In this previous post I had wondered about packaging "eBooks" (or is it "ebooks" or "e-books"?) in a password protected ZIP file.
The idea was that I'd have two main components:
- an online server that managed user login/credentials, etc.
- a custom web-browser that would be able to receive the ZIP password from the server upon user authentication and then read the ZIP contents into memory and push them out. This browser would disallow things like copy/pasting the content, printing, and accessing the content beyond a certain date, etc. depending upon permissions embedded in a permissions JSON file within the ZIP file.

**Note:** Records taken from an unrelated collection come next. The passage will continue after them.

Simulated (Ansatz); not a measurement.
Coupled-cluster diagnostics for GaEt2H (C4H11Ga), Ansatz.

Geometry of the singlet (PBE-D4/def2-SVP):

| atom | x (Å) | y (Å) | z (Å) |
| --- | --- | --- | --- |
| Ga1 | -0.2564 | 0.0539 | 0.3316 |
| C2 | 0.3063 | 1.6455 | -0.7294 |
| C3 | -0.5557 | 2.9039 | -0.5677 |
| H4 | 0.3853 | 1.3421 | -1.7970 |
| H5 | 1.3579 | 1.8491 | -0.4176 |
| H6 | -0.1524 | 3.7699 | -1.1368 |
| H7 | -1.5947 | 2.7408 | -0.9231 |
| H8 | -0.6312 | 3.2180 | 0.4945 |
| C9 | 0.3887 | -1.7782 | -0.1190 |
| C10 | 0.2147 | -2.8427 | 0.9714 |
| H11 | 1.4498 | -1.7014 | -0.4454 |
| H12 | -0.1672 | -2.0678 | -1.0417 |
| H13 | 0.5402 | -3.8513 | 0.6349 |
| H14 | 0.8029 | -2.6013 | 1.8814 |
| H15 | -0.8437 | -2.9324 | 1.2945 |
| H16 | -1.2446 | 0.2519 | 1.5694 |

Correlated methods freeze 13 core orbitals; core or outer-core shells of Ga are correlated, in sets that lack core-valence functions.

The premise is that this could allow what are essentially web pages, i.e. applications, to be read with some sort of easy protection and without the necessary constraints (and benefits) that a standardized format like EPUB provides.
Anyway, I did some early tests using the PyQT/WebKit library for Python.
I wrapped a single-page HTML file in a password protected ZIP file and had the local instance of the browser open the file after reading the contents inside the ZIP file (but without actually unzipping the files).
I'm going to skip over HTML5 audio/video tags for now because I *think* they aren't working due to a bug with the WebKit for PyQt4. I haven't tried PyQT5 yet, by the way. At any rate, downloading videos is clearly out of the question. It may simply be better to restrict audio/video content to online content only. That's to say that the files are online, but still only accessible via the custom browser upon authentication. Hell, it may be better for ALL the content to be online only as that would make the whole ZIP file thing unnecessary.
But let me get back to the ZIP file.
I was wrong in thinking I only needed the two components mentioned above.
Then I realized I needed a third component, and intermediary between the ZIP file and the browser. And that's a local server that would proxy all the hyperlinks and include requests. It would then retrieve the file from the ZIP file and serve it back up with the appropriate HTTP header for the MIME type.
To do that I needed a Python web-framework, preferably lightweight and with easy-to-follow documentation.
After finding the documentation for CherryPy a little too involved, I stumbled upon Bottle. And I'm sure glad I did. This whole ZIP thing was a proof-of-concept so I doubt it'll go anywhere (I still like the idea of a custom browser accessing protected online content). But I definitely see myself using Bottle to make desktop applications that look/feel like web applications.
… the proxy thing is working but loading large images is a little slow, so there it is.